Bruce to the rescue?

Big shots at the Brooklyn Public Library are eying developer Bruce Ratner as the key “partner” they need to jump start their long-delayed Visual and Performing Arts Library just two blocks from his proposed Atlantic Yards project.

No deals have been brokered between the institution and the developer, but officials from Forest City Ratner are talking to library trustees about funding the $120-million arts library, The Brooklyn Papers has learned.

“There have been several conversations,” said Danny Simmons, a member of the Brooklyn Public Library board and brother of rap impresario, Russell Simmons. “He would make a good partner. Ratner is building a huge, huge complex and one of the things that make it more attractive is surrounding cultural attractions. He has significant interest in making sure they succeed.”

The sleek, all-glass, Enrique Norten-designed building is a main feature of the city’s plan to surround the Brooklyn Academy of Music with a Lincoln-Center-style campus that includes new housing and cultural institutions.

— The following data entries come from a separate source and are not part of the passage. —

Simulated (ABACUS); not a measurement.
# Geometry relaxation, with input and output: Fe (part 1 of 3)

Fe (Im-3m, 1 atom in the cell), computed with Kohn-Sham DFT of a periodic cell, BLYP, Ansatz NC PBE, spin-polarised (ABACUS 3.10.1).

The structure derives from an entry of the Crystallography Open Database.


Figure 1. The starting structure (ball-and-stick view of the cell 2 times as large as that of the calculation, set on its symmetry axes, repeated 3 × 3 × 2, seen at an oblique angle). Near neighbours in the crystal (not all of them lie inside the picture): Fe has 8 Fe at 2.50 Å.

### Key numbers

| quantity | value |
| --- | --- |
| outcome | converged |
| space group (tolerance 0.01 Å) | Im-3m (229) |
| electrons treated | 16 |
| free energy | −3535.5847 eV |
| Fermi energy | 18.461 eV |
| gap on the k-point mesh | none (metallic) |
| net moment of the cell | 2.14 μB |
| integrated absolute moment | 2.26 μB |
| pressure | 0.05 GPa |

When the library design was unveiled in 2002, officials predicted a 2005 groundbreaking. Now that date has been pushed back to 2009.

Few art world insiders were shocked to hear that Ratner is considering underwriting the building. The developer is a longtime BAM trustee who chaired the institution’s board until 2001.

“If you look at the BAM playbills, you have to see that [Ratner] has a history of giving,” said Marilyn Gelber, executive director of Independence Community Foundation.

Yet Ratner’s Atlantic Yards project is so controversial in some quarters that many opponents are looking this possible gift horse in the mouth. To them, Ratner’s support for the Visual and Performing Arts Library only confirms old suspicions about the BAM Cultural District.

“When the hours for all libraries in Brooklyn have been reduced and inventory is outdated, we need to rethink putting what [little] capital we have into this visual arts library,” said Councilwoman Letitia James (D-Fort Greene).

“The state is relying on developers to make Downtown Brooklyn a playground for the rich, while ignoring basic needs in our community,” she added.

The latest plans for the “BAM Cultural District” show a theater designed by Atlantic Yards architect Frank Gehry, affordable office space for arts organizations, 350 units of housing (of which half would be middle- and low-income), plus a fountain designed to bring it all together.

Mayor Bloomberg allocated $74 million in financing for the cultural district in 2004 — but it has received no funding from the City Council since.